On 21/02/2021 13:56, RW wrote:
On Sun, 21 Feb 2021 11:28:51 +0100
Michael Storz wrote:

Am 2021-02-20 08:58, schrieb Dominic Raferd:
Is there a rule to catch cases where the domain of the Reply-To
header is a subtle variant on that in the To header. Take this
(real) example from a phishing email sent yesterday:

From: "Karen Howard" <ka...@interfacefm.com>
Reply-To: "Karen Howard" <ka...@intrefacefm.com>
Use the "Damerau–Levenshtein distance" to calcutate the similarity.
Since long I was interested to try this, but never found the time.
Did you have particular use in mind for that? The example above doesn't
seem all that useful as a phishing technique as it will fail DMARC.

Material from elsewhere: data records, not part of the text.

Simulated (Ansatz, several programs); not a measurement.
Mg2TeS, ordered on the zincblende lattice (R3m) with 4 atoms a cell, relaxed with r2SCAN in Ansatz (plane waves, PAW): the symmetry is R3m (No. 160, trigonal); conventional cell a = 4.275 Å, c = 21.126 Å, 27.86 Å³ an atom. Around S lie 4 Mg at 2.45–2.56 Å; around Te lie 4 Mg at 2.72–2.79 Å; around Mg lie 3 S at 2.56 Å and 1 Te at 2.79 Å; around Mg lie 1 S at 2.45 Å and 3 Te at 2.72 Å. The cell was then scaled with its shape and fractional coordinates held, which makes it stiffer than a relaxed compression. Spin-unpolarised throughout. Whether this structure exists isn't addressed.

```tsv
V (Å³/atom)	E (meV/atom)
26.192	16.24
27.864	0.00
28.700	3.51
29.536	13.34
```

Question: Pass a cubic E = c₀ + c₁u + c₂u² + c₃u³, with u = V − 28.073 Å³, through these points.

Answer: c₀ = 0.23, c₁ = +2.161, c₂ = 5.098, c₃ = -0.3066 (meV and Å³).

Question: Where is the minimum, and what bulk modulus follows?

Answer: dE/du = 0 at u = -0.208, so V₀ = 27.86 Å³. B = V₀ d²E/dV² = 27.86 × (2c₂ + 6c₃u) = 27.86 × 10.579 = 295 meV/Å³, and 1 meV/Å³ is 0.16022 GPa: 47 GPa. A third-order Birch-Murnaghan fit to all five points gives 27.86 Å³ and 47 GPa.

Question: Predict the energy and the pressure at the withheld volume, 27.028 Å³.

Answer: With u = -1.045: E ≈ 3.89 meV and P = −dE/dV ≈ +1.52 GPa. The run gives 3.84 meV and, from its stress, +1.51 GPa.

My suspicion  is that they are trying to exploit mail systems that
haven't yet adopted DMARC checking and that interfacefm.com was chosen
for its SPF record:

v=spf1 +a +mx +a:ns1.c57578.sgvps.net include:_spf.mailspamprotection.com

There's no -all or ~all on the end.
Yes this mail passed DMARC and it is cases like this that I want to catch. 99% of domains have not implemented full DMARC with p=quarantine|reject, so one can't rely on it (although it has a valuable role).